[IX-82] See [pp. 74], [380], of this volume.
[IX-83] Linares, Soc. Mex. Geog., Boletin, 3ra época, tom. i., pp. 103-5, calls it Mijcahotle. Brasseur, Hist. Nat. Civ., tom. i., pp. 148-51, applies the name to the whole plain, called by the Spaniards Llano de los Cues.
[IX-84] Almaraz, Apuntes, pp. 354-5, with plate.
[IX-85] 'It is certain, that where they stand, there was formerly a great city, as appears by the vast ruins about it, and by the grots or dens, as well artificial as natural.' Gemelli Careri, in Churchill's Col. Voyages, vol. iv., p. 514. Ruins of streets and plazas. Linares, in Soc. Mex. Geog., Boletin, 3ra época, tom. i., p. 104.

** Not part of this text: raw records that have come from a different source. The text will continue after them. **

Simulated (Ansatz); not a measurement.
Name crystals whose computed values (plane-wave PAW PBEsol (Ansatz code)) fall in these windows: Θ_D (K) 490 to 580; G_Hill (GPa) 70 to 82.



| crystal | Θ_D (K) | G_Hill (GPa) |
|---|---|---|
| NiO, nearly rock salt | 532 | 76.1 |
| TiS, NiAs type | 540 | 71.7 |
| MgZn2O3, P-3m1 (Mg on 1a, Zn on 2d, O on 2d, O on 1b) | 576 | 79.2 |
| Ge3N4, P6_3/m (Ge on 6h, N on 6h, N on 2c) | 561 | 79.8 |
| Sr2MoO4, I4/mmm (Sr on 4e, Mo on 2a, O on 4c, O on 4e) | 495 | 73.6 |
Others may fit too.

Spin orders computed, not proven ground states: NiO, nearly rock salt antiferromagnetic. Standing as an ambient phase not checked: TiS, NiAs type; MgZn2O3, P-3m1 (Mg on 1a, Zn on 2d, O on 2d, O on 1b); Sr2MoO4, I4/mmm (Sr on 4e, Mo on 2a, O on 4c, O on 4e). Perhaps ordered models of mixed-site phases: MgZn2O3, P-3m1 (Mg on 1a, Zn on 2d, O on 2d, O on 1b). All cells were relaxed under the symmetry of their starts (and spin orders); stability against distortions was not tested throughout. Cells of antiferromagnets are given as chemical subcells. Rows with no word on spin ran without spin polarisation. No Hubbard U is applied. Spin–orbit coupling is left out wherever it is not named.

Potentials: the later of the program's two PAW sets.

[IX-86] Mayer's Mex. as it Was, pp. 222-5, with cut. Thompson, Mex., p. 140, alluding probably to the same monument, locates it 'a few hundred yards from the pyramids, in a secluded spot, shut closely in by two small hillocks,' pronounces it undoubtedly a sacrificial stone, and estimates the weight at 25 tons. Beaufoy also speaks of an unsculptured sacrificial stone 11 by 4 by 4 feet. 'Une fort grande pierre semblable à une tombe, couverte d'hiéroglyphes.' Fossey, Mexique, p. 316. 'A massive stone column half buried in the ground.' Bullock's Across Mex., p. 166.
[IX-87] Veytia, Hist. Ant. Mej., tom. i., pp. 239-40, 247-9; Gondra, in Prescott, Hist. Conq. Mex., tom. iii., p. 39; Gemelli Careri, p. 514. Bullock, Across Mex., p. 165, says he saw as late as 1864, on the summit of the House of the Moon, an altar of two blocks, covered with white plaster evidently recent, with an aperture in the centre of the upper block, supposed to have carried off the blood of victims.
[IX-88] Lond. Geog. Soc., Jour., vol. vii., p. 10. 'One may shut his eyes and drop a dollar from his hand, and the chances are at least equal that it will fall upon something of the kind.' Thompson's Mex., p. 140. Plates of 12 terra-cotta heads in Nebel, Viaje. Cuts of 8 heads, some the same as Nebel's, in Mayer's Mex. as it Was, p. 227.
[IX-89] Sr Antonio García y Cubas, a member of the commission whose description of Teotihuacan I have used as my chief authority, has since published an Ensayo de un Estudio comparativo entre las Pirámides Egípcias y Mexicanas, Mexico, 1871, which I have received since writing the preceding pages. He gives the same plan and view that I have used, also a plan of the Egyptian pyramids in the plain of Ghizeh, and a plate representing part of a human face in stone from Teotihuacan. The author made some additional observations subsequently to the exploration of the commission, and gives the following dimensions, which vary somewhat from those I have given, especially the height: Sun—232 by 220 by 66 mètres; summit, 18 by 32 mètres; slope, north and south 31° 3´, east and west 36°; direction, E. to W. southern side, 83° N.W.; direction, N. to S. eastern side, 7° N.E. Direction, 'road of the dead' 8° 45´ N.E.; line through centres of the two pyramids, 10° N.W. Moon—156 by 130 by 46 mètres; eastern slope, 31° 30, southern slope, 36°; summit, 6 by 6 mètres; direction, north side, 88° 30´ N.W., east side, 1° 30´ N.E. The author thinks the difference in height may result from the fact that the ground on which the pyramids stand slopes towards the south, and the altitude was taken in one case on the south, in the other on the north.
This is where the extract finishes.